The technology under study will allow artists, sculptors, archaeologists, and researchers to view, analyze, and even reproduce artifacts digitally. As an initial demonstration sculptures made out of clay were digitized using an optical scanner and digital models created. The models thus created can form archives, which could be manipulated at any time to view, edit or fabricate. Scanning of Large Monuments and recreating them digitally is to be taken up.
Point clouds capturing using digital optical scanner and processing of point clouds, surface modeling and solid modeling with high end application software. Deploying reverse engineering and rapid prototyping technology, digital library and prototype are established. The database thus created can be used in future modification work or replication work as needed.
Research for development of cheap and affordable sculpting tool using rapid prototyping and Rapid Tooling methods.
Case Study - Digitizing a Hanuman Idol
India boasts of a very deep rooted culture and is bestowed with many instances of human creation from various ages in the form of temple monuments and other artifacts. Though these forms of art have survived the test of time, many have been destroyed because of human evil in the form of war and terrorism. One feels that theses forms of art should be saved at least in the form of digital instance. This case study is a direct outcome of this zeal of ours.

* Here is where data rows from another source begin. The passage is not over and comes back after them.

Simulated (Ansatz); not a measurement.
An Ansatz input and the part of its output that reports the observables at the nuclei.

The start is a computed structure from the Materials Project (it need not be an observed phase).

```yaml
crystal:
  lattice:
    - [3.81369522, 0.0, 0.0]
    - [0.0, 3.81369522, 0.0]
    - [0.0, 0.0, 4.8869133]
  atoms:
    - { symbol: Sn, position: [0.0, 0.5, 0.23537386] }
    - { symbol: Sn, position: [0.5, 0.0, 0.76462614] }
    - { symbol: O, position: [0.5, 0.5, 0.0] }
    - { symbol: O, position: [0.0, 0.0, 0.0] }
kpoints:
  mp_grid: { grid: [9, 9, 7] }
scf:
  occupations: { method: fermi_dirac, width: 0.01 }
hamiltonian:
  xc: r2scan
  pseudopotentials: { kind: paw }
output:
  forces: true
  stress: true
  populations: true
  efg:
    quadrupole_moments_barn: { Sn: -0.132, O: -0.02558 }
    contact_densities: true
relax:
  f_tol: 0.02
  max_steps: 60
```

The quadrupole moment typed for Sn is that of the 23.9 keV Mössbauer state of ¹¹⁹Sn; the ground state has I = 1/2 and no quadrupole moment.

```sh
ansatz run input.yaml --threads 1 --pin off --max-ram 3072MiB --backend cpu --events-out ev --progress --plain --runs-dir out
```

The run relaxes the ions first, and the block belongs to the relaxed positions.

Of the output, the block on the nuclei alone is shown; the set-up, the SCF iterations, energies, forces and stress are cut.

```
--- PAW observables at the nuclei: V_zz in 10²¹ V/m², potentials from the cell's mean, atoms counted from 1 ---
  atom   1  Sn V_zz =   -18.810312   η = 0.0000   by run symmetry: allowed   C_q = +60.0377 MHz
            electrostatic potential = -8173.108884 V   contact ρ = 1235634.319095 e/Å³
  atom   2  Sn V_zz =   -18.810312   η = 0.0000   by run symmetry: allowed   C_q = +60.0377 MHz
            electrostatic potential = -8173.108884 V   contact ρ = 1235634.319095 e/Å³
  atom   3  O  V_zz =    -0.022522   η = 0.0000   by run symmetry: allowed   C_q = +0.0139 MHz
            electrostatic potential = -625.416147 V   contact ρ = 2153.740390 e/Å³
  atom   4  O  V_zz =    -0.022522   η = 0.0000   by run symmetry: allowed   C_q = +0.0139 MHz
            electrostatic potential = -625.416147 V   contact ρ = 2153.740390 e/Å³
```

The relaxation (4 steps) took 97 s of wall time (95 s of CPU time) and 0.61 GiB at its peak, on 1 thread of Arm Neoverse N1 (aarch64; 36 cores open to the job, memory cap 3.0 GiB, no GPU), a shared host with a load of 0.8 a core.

A digitizing exercise of a Hanuman idol carved from rock slab was taken up. The choice of the subject was of interest to us since we were evaluating optical scanners in digitizing sculptures made of rock. Optical scanners have a high rate of digitizing and are non-contact and these are the essential advantages of using them for scanning large stone monuments. Figure 1 shows the idol chosen for scanning.
Figure 1: A Hanuman Idol
The idol's gross dimensions are ~ 1.25 ft x 2.5 ft x 0.5 ft. The time taken to scan the idol was approximately half an hour. The point cloud was then sampled based on curvature to ~ 1,30,000 points. The time taken to process the data was 25 minutes on a P-III 1GB RAM UNIX Workstation. The critical issue here is the requirement of computers with high-speed processing and large memory for real-time handling of huge point cloud data. The optical scanner provides features for setting scan density according to size of the object and intricacy of features. The point cloud and the STL file of the Hanuman idol is shown in figure 2.
Figure 2: Original Idol, Point Cloud and the STL created from it.
The virtual cloud model now forms an indestructible medium of preservation. An instance of this model can be fabricated at any point of time. Other examples of point clouds are given in Figure 3.
Figure 3: Point-Cloud Examples
For digitizing 3D objects, Faro Arm and ATOS II scanner are used at the CAD lab. The Faro Arm is a counter-balanced, temperature compensated, six degree of freedom measurement arm. It is constructed of anodized, aircraft aluminum with precision bearings. Proprietary, hybrid analog/digital transducers at each of six joints combine to provide complete point position (XYZ) and orientation (IJK).
Another scanner, an ATOS II Optical digital scanner is also available at the lab. It is a non-contact scanner and gives very high precision readings.
Figure 4: Faro Arm and ATOS II Scanner
The main Rapid Prototyping (RP) source at IIT Kanpur is a Fused Deposition Modeling (FDM) RP system at Computer Aided Design Lab (CAD Lab), a central facility of the institution. The system is Stratasys FDM 1650, equipped for prototyping with ABS plastic. It can build models of size upto 254*254*254 mm (10*10*10 inch).
Another RP machine in the lab is a Solid Ground Curing (SGC) system. The system is Cubital Solider 5600 and is an industry class machine. For data acquisition for RE at CAD Lab, a Silver Series FARO arm is used. Vacuum casting system, Epoxy Tooling, Arc Spray Gun and Low Melting Alloy Furnace all from HEK are the Rapid Tooling (RT) facilities available at the CAD Lab. The main computing facilities at CAD Lab are two Silicon Graphics Workstations on IRIX platform, several PCs with 512MB RAM and 40GB local disks.
Figure 5: StrataSys FDM and Cubital Solider SGC
Almost all CAD systems are capable of exporting part models in the .STL format. Different fabrication methods exist for RP but nearly all (including FDM) use the same geometry input format called STL (Stereo Lithography), which consists of a list of triangular facet data. The STL format has advantages due to its simple structure and ease of use and availability of robust computational algorithms. I-DEAS Master Series, CATIA and AutoCAD (solid modeling), Surfacer, RE Software in the CAD Lab are capable of exporting the data in the specified format. The data in the STL format is converted to machine language for FDM using Quick-Slice and for SGC using Data Front End.